Sand grit boxes - waiting, waiting 

Wild moors 

Lovely village scenery


If there is no where to park, just stop! 

Angel of the North, just flying by 

Northumberland scenery, just a little bit different 

Chester Fort 

Where did the show go? 

Pretending to be a statue 

Having a hot bath 

The bath house 

More Northumberland countryside 

At last, Hadrian's Wall 

Willowford Farm


It was with sadness, and much time, that we said goodbye to our hosts at Glendale B & B – such a wonderful place to stay. With the temperature at a rather cool 7 degrees, we headed across the moors, following many narrow and winding roads with their roadside sand grit boxes just waiting for some ice. The moors are such an amazing area of contrasts; some are very bleak and desolate with nothing growing except the heather and bracken fern (all quite dead at the moment), other areas in the small valleys are more sheltered and this is were the trees grow alongside the twisting streams and everything is very green and mossy.
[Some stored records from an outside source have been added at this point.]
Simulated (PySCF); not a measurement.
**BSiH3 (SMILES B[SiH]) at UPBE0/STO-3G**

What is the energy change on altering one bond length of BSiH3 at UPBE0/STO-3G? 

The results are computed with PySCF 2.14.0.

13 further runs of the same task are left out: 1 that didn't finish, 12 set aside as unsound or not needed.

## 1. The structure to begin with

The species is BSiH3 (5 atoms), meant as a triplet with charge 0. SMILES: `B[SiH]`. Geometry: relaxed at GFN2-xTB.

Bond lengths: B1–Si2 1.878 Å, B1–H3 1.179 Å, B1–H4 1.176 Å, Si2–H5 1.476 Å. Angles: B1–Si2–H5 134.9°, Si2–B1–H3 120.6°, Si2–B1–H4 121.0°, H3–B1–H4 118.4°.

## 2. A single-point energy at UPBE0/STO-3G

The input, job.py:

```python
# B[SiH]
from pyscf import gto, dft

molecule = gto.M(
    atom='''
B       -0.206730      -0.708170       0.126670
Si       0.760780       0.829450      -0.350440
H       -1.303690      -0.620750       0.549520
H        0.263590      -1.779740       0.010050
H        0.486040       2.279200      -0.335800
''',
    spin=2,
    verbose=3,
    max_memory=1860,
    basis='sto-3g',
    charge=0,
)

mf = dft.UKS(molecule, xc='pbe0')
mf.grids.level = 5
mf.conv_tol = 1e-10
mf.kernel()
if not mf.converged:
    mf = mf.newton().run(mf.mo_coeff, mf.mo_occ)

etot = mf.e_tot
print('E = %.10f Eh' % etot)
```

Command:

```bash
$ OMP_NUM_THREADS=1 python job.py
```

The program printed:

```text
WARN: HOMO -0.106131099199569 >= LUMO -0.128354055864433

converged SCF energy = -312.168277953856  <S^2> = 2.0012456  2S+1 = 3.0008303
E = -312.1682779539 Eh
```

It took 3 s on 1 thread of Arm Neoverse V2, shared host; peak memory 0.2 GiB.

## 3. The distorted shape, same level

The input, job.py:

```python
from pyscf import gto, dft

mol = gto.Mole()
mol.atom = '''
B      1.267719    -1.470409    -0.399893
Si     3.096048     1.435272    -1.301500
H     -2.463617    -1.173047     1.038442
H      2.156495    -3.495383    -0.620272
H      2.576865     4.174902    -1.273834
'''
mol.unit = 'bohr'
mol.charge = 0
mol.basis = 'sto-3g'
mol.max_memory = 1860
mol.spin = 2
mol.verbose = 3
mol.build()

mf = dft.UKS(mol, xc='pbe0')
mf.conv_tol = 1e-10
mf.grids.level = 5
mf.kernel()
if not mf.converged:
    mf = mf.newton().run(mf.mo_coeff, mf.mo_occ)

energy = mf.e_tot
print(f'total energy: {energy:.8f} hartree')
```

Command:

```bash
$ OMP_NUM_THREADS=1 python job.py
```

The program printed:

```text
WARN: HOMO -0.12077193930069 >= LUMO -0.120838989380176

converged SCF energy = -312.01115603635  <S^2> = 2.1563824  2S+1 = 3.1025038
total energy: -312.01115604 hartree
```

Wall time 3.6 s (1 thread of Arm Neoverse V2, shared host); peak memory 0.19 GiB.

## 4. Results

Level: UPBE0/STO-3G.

Unfortunately, our journey today involved a fair bit of travel on motorways, but it did seem to be the only way to skirt Newcastle. The most exciting structure we saw, apart from coal fired power stations, was the Angle of the North. This huge sculpture flashed by almost before I could get the camera out.

By this time, the temperature was dropping and the rain was coming down in earnest and it being past the lunch hour, we decided to treat ourselves, for the first time, to a Little Chef meal (these are family friendly restaurants, far more upmarket than McDonalds, scattered along the roadways). Not too bad, either.

We were now in Hadrian’s Wall territory, so the first stop was the visitor information centre to be advised on the best sites to visit. Of course, we had to back track about 11 miles to Chester Fort and its bathhouse and museum, but did manage to look around this interesting site between showers. We were amazed that we were actually able to work among the ruins, touch them, even sit on them. Our next stop was at Housestead and after walking through the mud to the track through the sheep paddock, I realised there was a half mile walk uphill, into a stiff breeze and with very dark rain clouds fast approaching. It didn’t take long to decide a photo with the zoom lens and a read of the brochure would suffice as a visit to this place. Back into the car and on to the next fort, with the rain belting down and the temperature dropping to 5 degrees. Another fort on top of another hill, but not quite as far to walk and at least it had stopped raining. At last, we actually got to see the Wall!!! After a walk around the ruins, and another sheep paddock (yes, AQIS will want to disinfect our shoes), it was on to our B & B and Moorfield Farm, a working farm. Guess what was all the way beside the long driveway? Hadrian’s Wall – and we had spent all afternoon wandering around “having jolly good fun” looking for it!

Tonight we get to sleep in a converted cow byre – it is very nice, on the ground floor (no stairs to carry cases up), has underfloor heating and an ultra modern ensuite. The young couple who own the place also serve a three course dinner (for a fee, of course) each evening.